Last Monday, the Financial Security Commission of the Republic of Mauritius published guidelines for the regulation applying to companies that wish to launch their STO, i.e. Security Token Offering.
According to the report, the regulation includes the legal requirements applicable to STO projects that can only proceed following the preliminary approval by the FSC.
In this respect, the document reads as follows:
“When STOs are conducted in or from within Mauritius, the offering of such Securities Tokens shall be subject to the Securities Act 2005 and any Regulations or FSC Rules issued thereunder including the requirement for a prospectus, as may be applicable”.
In addition, the FSC classifies security tokens as the digital representation of securities, as defined by the Securities Act of 2005, i.e. including economic or ownership rights in relation to the company that issues them during the STO period, in which it raises funds.
Excluded from prior legal approval are, however, all offers of securities dedicated to particular categories such as investors and funds defined as “sophisticated” or “expert”, or for professional investment schemes.
The document also clarifies the obligation for anyone wishing to carry out transactions involving security tokens to hold a licence as well as the obligation to perform adequate due diligence with regard to STOs, including a disclosure obligation.

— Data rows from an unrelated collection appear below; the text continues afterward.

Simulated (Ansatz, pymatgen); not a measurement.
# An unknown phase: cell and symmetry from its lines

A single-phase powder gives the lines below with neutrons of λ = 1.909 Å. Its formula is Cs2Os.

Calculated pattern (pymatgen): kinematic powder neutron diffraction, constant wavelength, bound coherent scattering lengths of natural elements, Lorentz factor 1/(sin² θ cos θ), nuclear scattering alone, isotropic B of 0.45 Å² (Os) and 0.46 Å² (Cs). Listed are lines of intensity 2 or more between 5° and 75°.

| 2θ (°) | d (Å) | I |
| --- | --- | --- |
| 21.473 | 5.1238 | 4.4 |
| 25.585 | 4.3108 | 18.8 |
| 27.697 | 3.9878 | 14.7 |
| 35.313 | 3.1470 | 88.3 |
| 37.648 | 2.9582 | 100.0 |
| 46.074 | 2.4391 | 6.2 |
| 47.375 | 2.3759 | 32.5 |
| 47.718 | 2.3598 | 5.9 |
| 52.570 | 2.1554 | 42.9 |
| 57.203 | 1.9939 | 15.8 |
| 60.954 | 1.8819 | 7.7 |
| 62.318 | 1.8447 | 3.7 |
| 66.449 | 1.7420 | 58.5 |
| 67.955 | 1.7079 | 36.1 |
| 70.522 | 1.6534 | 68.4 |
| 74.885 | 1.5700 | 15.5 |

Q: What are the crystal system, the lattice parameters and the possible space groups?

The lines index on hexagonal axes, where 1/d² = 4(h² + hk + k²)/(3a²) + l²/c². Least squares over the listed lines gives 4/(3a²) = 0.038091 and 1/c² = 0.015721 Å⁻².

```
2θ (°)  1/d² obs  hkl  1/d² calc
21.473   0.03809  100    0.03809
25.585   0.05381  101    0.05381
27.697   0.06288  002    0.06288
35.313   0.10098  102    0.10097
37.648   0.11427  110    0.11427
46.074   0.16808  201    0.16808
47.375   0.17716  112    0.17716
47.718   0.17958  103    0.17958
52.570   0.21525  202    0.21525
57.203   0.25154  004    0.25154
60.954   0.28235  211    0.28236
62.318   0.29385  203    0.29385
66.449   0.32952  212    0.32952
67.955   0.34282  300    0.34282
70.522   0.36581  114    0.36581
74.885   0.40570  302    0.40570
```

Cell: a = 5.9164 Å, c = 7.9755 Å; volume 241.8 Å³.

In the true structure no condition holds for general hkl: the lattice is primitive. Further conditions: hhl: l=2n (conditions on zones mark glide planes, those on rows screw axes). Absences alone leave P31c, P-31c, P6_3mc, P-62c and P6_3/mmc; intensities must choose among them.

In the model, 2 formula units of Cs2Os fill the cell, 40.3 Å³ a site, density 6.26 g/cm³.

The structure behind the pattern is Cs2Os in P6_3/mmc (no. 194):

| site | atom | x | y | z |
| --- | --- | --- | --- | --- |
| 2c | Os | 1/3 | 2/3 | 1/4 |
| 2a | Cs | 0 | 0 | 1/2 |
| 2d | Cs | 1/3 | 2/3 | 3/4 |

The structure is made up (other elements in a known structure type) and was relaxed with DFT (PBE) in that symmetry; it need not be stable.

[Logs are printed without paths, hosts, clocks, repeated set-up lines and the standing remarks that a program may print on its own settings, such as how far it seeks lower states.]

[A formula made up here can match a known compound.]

Finally, the document defines the nature of security tokens as “high risk” and suggests the following with regard to investments:
“The FSC urges all prospective investors to fully ascertain the related risks prior to committing any funds for investment in Securities Tokens. In addition, the FSC hereby informs investors that any investment in Securities Tokens is at their own risks and that they are not protected by any statutory compensation arrangement in Mauritius”.